Orlando City Soccer Club, the 21st franchise to join the MLS, announced earlier this year that they would be partnering with Chick-fil-A for the club’s upcoming inaugural season. As part of the partnership, Orlando City fans who don the club’s gear into participating Chick-fil-A locations on game day will receive a special promotion. Orlando City Founder and President, Phil Rawlins welcomed the partnership by stating, “They share our passion for serving our community, and have put together a unique platform to help our fans celebrate each and every game day!”
However, Rawlins’s enthusiasm was not nearly as evident in fan responses to the partnership on social media platforms such as Twitter. Chick-fil-A has previously been faced with controversy regarding CEO Dan Cathy’s remarks against same-sex marriage and his monetary contributions to political organizations that oppose LGBT rights. Some fans voiced their concerns on Twitter, expressing their disappointment that the club was partnering with “a bigoted company” or “an openly anti-gay sponsor.” Others raised the concern that Chick-fil-A is not open for business on Sundays, but the Orlando City SC plays 11 out of 34 of its matches on Sundays.

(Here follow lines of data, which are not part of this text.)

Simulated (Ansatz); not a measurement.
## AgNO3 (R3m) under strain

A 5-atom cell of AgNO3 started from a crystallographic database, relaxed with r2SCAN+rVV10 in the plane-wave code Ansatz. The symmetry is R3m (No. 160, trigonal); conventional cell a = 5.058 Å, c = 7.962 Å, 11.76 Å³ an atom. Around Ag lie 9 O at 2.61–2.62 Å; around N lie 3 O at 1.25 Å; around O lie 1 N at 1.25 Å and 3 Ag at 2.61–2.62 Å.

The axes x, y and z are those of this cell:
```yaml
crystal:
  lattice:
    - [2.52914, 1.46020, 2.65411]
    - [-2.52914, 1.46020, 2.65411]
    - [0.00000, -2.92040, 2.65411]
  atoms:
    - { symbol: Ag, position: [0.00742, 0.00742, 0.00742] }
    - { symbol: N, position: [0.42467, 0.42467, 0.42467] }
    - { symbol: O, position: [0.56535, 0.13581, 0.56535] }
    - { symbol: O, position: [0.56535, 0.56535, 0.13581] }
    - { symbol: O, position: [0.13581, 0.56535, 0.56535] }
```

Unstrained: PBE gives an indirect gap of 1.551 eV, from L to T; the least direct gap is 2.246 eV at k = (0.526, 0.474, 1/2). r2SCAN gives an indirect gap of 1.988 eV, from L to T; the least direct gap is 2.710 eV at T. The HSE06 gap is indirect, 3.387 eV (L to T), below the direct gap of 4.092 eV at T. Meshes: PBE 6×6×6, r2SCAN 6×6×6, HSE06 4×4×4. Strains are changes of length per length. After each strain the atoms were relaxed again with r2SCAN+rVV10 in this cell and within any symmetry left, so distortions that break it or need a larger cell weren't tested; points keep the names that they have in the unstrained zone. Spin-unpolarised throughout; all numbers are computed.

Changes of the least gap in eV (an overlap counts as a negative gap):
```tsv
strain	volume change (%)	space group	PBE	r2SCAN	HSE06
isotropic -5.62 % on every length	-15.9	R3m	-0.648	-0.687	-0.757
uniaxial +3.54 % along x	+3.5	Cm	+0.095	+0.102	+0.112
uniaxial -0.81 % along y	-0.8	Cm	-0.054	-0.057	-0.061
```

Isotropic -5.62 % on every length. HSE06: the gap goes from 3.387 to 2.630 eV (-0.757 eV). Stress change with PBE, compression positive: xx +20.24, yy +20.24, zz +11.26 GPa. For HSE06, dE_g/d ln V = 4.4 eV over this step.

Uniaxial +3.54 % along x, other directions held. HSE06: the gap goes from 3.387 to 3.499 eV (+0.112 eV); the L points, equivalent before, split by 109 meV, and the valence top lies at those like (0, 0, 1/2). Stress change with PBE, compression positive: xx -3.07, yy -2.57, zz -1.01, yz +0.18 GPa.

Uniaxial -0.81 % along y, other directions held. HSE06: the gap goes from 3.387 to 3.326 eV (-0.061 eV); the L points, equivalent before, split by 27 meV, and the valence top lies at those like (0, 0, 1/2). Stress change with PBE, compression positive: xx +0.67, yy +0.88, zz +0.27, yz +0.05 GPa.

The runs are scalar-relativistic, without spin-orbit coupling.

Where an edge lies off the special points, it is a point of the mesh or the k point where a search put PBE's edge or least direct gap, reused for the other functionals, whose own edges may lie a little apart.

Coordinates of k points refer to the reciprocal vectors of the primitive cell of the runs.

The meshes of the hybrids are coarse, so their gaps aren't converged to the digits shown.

In the larger spectrum of soccer history, controversial sponsorship deals are not unheard of. For example, FC Barcelona’s shirt deal with the Qatar Foundation brought an end to an era during which the club did not receive payment from a commercial shirt sponsor. Manchester United’s four year association with AIG, the American insurance corporation that was the recipient of bailouts after the 2008 financial crisis, was also heavily criticized. The Bolton Wanderers are also currently partnered with 188Bet, a company that has offered live betting on academy and youth matches.
Soccer clubs have become symbols and sources of identity for many fans, and when the clubs begin accepting support from companies and corporations that supporters do not identify with, the relation between fan and club is strained.